Italian Opera in Vienna

Though we often hear about globalization as being a trademark of the contemporary world, cosmopolitan musical culture was no stranger to 18th-century Vienna. The Habsburg court, which oversaw the sprawling Austro-Hungarian empire, was multilingual, and for most of the century, upper-class Viennese audiences could take their pick between French and Italian opera performances at the court. German-language operas (or “Singspiele”), meanwhile, were shunted to the side.

In 1770, however, the imperial court discontinued the performance of French operas and ballets, citing the enormous expenses needed for their production. In 1778, Emperor Joseph II introduced the Nationalsingspiel, a project that promoted the German Singspiel, as part of an effort to unify the German-speaking nation. It initially seemed that the Nationalsingspiel had sounded the death knell for Italian opera in Vienna as well. But after witnessing the success of an Italian performance directed by the impresario Giuseppe Bustelli in 1779, Joseph II reappointed an Italian operatic troupe to the Viennese court. Two years later, he hired Lorenzo Da Ponte as the troupe’s chief librettist.

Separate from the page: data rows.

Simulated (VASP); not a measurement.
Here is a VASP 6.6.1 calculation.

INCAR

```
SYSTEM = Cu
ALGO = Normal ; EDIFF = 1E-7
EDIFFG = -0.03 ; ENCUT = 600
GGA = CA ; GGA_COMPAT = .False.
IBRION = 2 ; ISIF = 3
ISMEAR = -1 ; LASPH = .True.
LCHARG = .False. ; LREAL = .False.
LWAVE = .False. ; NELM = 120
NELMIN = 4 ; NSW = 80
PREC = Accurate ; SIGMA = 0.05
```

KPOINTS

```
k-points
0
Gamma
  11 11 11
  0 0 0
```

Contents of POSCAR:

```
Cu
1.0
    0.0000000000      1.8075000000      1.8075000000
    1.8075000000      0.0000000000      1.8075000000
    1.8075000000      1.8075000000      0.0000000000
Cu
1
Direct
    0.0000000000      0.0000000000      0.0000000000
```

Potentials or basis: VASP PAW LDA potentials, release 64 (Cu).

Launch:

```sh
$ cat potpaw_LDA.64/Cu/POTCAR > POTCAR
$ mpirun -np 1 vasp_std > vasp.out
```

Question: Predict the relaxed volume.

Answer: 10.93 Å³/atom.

In other words, opera in Mozart’s Vienna was much like it is today: Composers, librettists, and impresarios negotiated a landscape of shifting fi nancial and political demands—responding to the evolving tastes of both audiences and individual patrons. The repertoire of Joseph’s court theater, named the Burgtheater (“Castle Theater”), testifies to these shifting operatic preferences. In 1782, Mozart’s German Singspiel Die Entführung aus dem Serail was written specifically for this theater. Just a few years later, the theater hosted the premieres of his Italian opere buffe Le Nozze di Figaro (1786) and Così fan tutte (1790), as well as the first performance of Don Giovanni in Vienna (1788), while Mozart’s final Singspiel, Die Zauberflöte (1791), premiered at the independent Theater auf der Wieden.